Does religion appear to be related to the outcome? Since there is a gradation of rates of STEM professions between the groups, it would appear so.

4.6.1.2 Outcome and Numerical Predictor

Now, let’s visualize the relationship between a categorical outcome (Class) and a numerical predictor (essay_length).

l10_breaks <- scales::trans_breaks("log10", function(x) 10^x)
l10_labels <- scales::trans_format("log10", scales::math_format(10^.x))

gam_dat <- 
  okc_train %>% 
  dplyr::select(essay_length, Class) %>% 
  arrange(essay_length)

gam_small <- 
  gam_dat %>%
  distinct(essay_length) 

gam_mod <- mgcv::gam(Class ~ s(essay_length), data = gam_dat, family = binomial())

gam_small <- gam_small %>%
  mutate(
    link = -predict(gam_mod, gam_small, type = "link"),
    se = predict(gam_mod, gam_small, type = "link", se.fit = TRUE)$se.fit,
    upper = link + qnorm(.975) * se,
    lower = link - qnorm(.975) * se,
    lower = binomial()$linkinv(lower),
    upper = binomial()$linkinv(upper),
    probability = binomial()$linkinv(link)
  )

brks <- l10_breaks(exp(okc_train$essay_length))

essay_hist <- 
  ggplot(okc_train, aes(x = exp(essay_length))) + 
  geom_histogram(binwidth = .1, col = "#FEB24C", fill = "#FED976") + 
  facet_wrap(~ Class, ncol = 1) + 
  scale_x_log10(breaks = brks, labels = l10_labels) +
  xlab("Essay Character Length") + 
  theme_bw() +
  theme(plot.margin = unit(c(0,1,0,1.2), "cm")) + 
  ggtitle("(a)")

essay_gam <- 
  ggplot(gam_small, aes(x = exp(essay_length))) + 
  geom_line(aes(y = probability)) + 
  geom_ribbon(aes(ymin = lower, ymax = upper), fill = "grey", alpha = .5) + 
  geom_hline(yintercept = stem_rate, col = "red", alpha = .35, lty = 2)  + 
  scale_x_log10(breaks = brks, labels = l10_labels) +
  theme_bw() + 
  xlab("") +
  theme(plot.margin = unit(c(0,1,0,1.2), "cm"))+ 
  ggtitle("(b)")

essay_hist / essay_gam

The black line represents the class probability of the logistic regression model and the bands denote 95% confidence intervals around the fit. The horizontal red line indicates the baseline probability of STEM profiles from the training set.

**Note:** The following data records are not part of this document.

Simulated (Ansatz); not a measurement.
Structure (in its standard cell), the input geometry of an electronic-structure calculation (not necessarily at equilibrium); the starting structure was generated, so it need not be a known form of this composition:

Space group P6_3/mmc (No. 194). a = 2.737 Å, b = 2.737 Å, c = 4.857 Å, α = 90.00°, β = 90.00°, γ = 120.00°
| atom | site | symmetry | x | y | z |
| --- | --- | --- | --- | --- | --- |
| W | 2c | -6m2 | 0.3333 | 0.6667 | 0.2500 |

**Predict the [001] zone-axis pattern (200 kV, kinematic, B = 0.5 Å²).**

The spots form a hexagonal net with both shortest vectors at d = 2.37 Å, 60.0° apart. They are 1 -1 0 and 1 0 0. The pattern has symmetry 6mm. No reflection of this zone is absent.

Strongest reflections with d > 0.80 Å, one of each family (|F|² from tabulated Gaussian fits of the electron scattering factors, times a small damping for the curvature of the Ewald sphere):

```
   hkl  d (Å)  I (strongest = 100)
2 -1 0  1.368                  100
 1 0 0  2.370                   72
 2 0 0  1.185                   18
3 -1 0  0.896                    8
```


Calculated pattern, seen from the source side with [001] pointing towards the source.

This predictor might be worth including in a model but is unlikely to show a strong effect on its own.

4.6.2 Exploring Relationships Between Categorical Predictors

When considering relationships between categorical data, there are several options. Once a cross-tabulation between variables is created, mosaic plots can once again be used to understand the relationship between variables.

okc_train <- 
  okc_train %>% 
  mutate(
    drugs = factor(as.character(drugs),
                   levels = c("drugs_missing", "never", "sometimes", "often")),
    drinks = factor(as.character(drinks),
                    levels = c("drinks_missing", "not_at_all", "rarely", 
                               "socially", "often", "very_often", "desperately"))
  )

dd_tab <- table(okc_train$drugs, okc_train$drinks, dnn = c("Drugs", "Alcohol"))


# Formatting for slightly better printing
plot_tab <- dd_tab
dimnames(plot_tab)[[1]][1] <- "missing"
dimnames(plot_tab)[[2]] <- gsub("_", " ", dimnames(plot_tab)[[2]])
dimnames(plot_tab)[[2]][1] <- "missing"
dimnames(plot_tab)[[2]][6] <- "often\n"
dimnames(plot_tab)[[2]][6] <- "very often"
dimnames(plot_tab)[[2]][7] <- "\ndesperately"

mosaic(
  t(plot_tab),
  highlighting = TRUE,
  highlighting_fill = rainbow_hcl,
  margins = unit(c(6, 1, 1, 8), "lines"),
  labeling = labeling_border(
    rot_labels = c(90, 0, 0, 0),
    just_labels = c("left", "right",
                    "center",  "right"),
    offset_varnames = unit(c(3, 1, 1, 4), "lines")
  ),
  keep_aspect_ratio = FALSE
)

In the cross-tabulation between alcohol and drug use, the χ2 statistic is very large (4043.8) for its degrees of freedom (18) and is associated with a very small p-value (0). This indicates that there is a strong association between these two variables.

ca_obj <- CA(dd_tab, graph = FALSE)

ca_drugs <- as.data.frame(ca_obj$row$coord)
ca_drugs$label <- gsub("_", " ", rownames(ca_drugs))
ca_drugs$Variable <- "Drugs"

ca_drinks <- as.data.frame(ca_obj$col$coord)
ca_drinks$label <- gsub("_", " ", rownames(ca_drinks))
ca_drinks$Variable <- "Alcohol"

ca_rng <- extendrange(c(ca_drinks$`Dim 1`, ca_drinks$`Dim 2`))
ca_x <- paste0("Dimension #1 (",
               round(ca_obj$eig["dim 1", "percentage of variance"], 0),
               "%)")
ca_y <- paste0("Dimension #2 (",
               round(ca_obj$eig["dim 2", "percentage of variance"], 0),
               "%)")

ca_coord <- rbind(ca_drugs, ca_drinks)

ca_plot <-
  ggplot(ca_coord, aes(x = `Dim 1`, y = `Dim 2`, col = Variable)) + 
  geom_vline(xintercept = 0) + 
  geom_hline(yintercept = 0) + 
  geom_text(aes(label = label)) + 
  xlim(ca_rng) + ylim(ca_rng) + 
  xlab(ca_x) + ylab(ca_y) + 
  coord_equal()

ca_plot

## Warning: Removed 1 rows containing missing values (`geom_text()`).

The correspondence analysis principal coordinates for the drug and alcohol data in the OkCupid data.